Chapter 25 Why PLS doesn’t always work

Learning goals for this lesson

Understand why PLS regression sometimes doesn’t perform as expected
Be able to make temperature response plots for agroclimatic metrics
Be able to relate temperatures at a study site to temperature responses of models to anticipate whether PLS analysis will be effective

25.1 Disappointing PLS performance

As we’ve seen in the previous chapter, results from PLS regression often don’t allow easy delineation of temperature response phases, especially when it comes to the chilling period. This problem didn’t really go away after replacing temperatures with agroclimatic metrics in the analysis. In many cases, we saw some short periods that matched the expected pattern, but these often only occurred at the beginning and end of the likely endodormancy phase, with a large gap between them.

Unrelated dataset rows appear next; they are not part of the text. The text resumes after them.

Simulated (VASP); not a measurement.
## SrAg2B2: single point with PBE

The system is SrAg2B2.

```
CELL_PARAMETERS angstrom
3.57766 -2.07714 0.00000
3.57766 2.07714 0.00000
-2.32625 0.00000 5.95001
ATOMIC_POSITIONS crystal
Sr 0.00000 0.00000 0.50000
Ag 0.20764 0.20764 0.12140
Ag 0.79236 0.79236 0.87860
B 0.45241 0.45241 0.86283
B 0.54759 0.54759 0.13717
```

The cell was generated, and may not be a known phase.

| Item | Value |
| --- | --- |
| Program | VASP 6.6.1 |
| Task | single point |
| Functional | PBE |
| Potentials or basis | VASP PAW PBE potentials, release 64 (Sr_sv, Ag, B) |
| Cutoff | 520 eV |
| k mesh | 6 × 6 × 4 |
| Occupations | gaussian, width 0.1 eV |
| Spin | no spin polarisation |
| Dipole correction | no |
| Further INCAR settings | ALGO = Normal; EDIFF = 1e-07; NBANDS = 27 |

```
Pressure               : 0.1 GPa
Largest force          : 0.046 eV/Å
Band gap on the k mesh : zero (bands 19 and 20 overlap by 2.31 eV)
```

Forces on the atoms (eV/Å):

To understand what’s going on here, we have to remind ourselves of what the analysis procedure we’re using can accomplish - and what it can’t.

25.2 What PLS regression can find

What PLS looks for is responses of a response variable to variation in the input variable. We’ve already learned earlier that this response should be monotonic, i.e. the response (bloom date) should be either positively or negatively correlated with the input variables. The sign of this relationship should not change halfway through the range of the input variables.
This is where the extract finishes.